4.8. No Defaults. Neither the Company nor any of its subsidiaries is
in violation or default of any provision of its certificate of incorporation or
bylaws, or any organizational documents, or is in breach with respect to any
provision of any agreement, judgment, decree, order, mortgage, deed of trust,
lease, franchise, license, indenture, permit or other instrument to which it is
a party or by which it or any of its properties are bound which violation,
default or breach would have a Material Adverse Effect; and there does not exist
any state of facts which constitutes ail event of default on the part of the
Company or any such subsidiary as defined in such documents or which, with
notice or lapse of time or both, would constitute such an event of default.

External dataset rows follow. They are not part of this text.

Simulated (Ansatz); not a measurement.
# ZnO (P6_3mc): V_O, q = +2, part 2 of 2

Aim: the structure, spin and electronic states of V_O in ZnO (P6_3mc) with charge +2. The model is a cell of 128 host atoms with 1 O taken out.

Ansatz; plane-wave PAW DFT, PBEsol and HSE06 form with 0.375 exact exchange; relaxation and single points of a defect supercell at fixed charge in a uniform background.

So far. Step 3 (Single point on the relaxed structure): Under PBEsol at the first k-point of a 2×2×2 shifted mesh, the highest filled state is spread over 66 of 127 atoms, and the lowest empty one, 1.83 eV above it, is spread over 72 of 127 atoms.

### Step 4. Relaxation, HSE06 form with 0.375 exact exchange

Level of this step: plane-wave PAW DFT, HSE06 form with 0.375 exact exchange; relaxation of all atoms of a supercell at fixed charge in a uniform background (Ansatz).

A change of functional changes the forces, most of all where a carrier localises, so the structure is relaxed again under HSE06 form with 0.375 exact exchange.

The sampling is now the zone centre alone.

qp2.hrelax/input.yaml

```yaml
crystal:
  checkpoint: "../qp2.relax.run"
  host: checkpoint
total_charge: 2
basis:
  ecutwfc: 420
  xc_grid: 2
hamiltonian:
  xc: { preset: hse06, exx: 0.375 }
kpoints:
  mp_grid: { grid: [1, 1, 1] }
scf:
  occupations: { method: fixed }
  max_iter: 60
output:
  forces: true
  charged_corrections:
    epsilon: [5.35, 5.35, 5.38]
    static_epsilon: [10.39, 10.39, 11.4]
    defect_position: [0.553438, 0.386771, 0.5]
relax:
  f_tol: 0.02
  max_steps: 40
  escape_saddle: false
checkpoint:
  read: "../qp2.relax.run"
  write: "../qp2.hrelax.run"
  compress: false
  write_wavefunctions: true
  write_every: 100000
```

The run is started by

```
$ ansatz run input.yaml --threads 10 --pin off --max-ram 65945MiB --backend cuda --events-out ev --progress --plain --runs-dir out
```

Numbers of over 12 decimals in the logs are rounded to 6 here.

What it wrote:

4.9. Governmental Consents. No consent, approval, order or
authorization of, or registration, qualification, designation, declaration or
filing with, any federal, state, or local governmental authority on the part of
the Company is required in connection with the consummation of the transactions
contemplated by this Agreement ("Consents") except for (a) such Consents which
are not material, (b) compliance with the securities and blue sky laws in the
states and other jurisdictions in which Shares are offered and/or sold, which
compliance will be effected in accordance with such laws, and (c) the filing and
effectiveness of a Registration Statement and any amendments thereto with the
SEC as contemplated by Section 8.1 hereof. The Company and its subsidiaries are
conducting business in compliance with all applicable laws, rules and
regulations of the jurisdictions in which it is conducting business, including
but not limited to, all applicable local, state and federal environmental laws
and regulations, except where the failure to so comply would not have a Material
Adverse Effect.
4.10. Taxes. Each of the Company and its subsidiaries have filed all
necessary federal, state and foreign income and franchise tax returns and have
paid or accrued all taxes shown as due thereon except for such taxes as are
being contested in good faith, and the Company has no knowledge of any tax
deficiency winch has been or might be asserted or threatened against the Company
or its subsidiaries which would have a Material Adverse Effect.
4.11. Insurance. The Company and its subsidiaries maintain property,
general liability, directors and officers and errors and omissions insurance
policies of the types and in the amounts generally deemed adequate for its
business covering all risks customarily insured against, all of which insurance
is in full force and effect.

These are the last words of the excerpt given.